Date: November 24, 2015

Summary:
Out of home ad spending appears to be immune to many of the problems dogging other traditional media of late.

Body:
Out of home ad spending appears to be immune to many of the problems dogging other traditional media of late.

While newspapers, magazines, radio and even now television are struggling to hold on to advertising dollars, OOH revenue is going up.

That continued in third quarter, when ad spending increased by 4.3 percent over last year, according to the Outdoor Advertising Association of America.

Spending hit $1.71 billion, and it marked the medium’s 22nd straight quarter of growth.
By contrast, Kantar Media estimates overall ad spending was down by about 4 percent in third quarter.

There are three main reasons for OOH’s continued health compared to other traditional media.

The first, and most notable, is that unlike print and broadcast, OOH is not seeing advertisers flee to digital.

Standard Media Index, which tracks ad spending on the part of 80 percent of U.S. agencies, notes that the impact of digital on OOH has been minimal.

Most advertisers are not shifting budgets out of OOH to the web. Instead, they’re taking that money from other traditional media.

According to SMI data for October, the first month of fourth quarter, OOH barely saw any shift in its budget in the top six ad categories compared to last year, whereas radio, for instance, saw a decline in nearly every category. And newspapers were off 11 percent in retail alone.

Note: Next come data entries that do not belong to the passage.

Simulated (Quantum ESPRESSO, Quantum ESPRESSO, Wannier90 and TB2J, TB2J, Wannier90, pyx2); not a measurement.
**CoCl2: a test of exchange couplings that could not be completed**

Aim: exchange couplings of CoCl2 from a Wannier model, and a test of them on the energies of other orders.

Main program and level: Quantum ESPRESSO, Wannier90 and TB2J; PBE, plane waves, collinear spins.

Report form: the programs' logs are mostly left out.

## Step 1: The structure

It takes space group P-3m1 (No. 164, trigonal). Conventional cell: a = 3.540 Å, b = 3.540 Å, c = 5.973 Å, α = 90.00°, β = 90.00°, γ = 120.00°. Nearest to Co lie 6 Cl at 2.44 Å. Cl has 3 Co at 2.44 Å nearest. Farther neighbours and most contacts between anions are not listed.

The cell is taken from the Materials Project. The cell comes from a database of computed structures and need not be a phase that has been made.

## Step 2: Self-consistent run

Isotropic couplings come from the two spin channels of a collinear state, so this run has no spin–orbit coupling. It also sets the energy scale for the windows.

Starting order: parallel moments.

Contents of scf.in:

Another key to OOH’s continued growth has been its ability to integrate neatly with the hottest thing in advertising, mobile.

Advertisers can add mobile components to their campaigns easily through Bluetooth or QR codes. That’s just not possible with other media.

Finally, top ad categories increased their OOH spending in third quarter. Retail, the No. 2 category, was up 10 percent, to $16.4 million, the biggest growth for any top-10 category.

The No. 1 (miscellaneous services and amusements) and No. 3 (media and advertising) categories were also both up at least 7 percent from last year.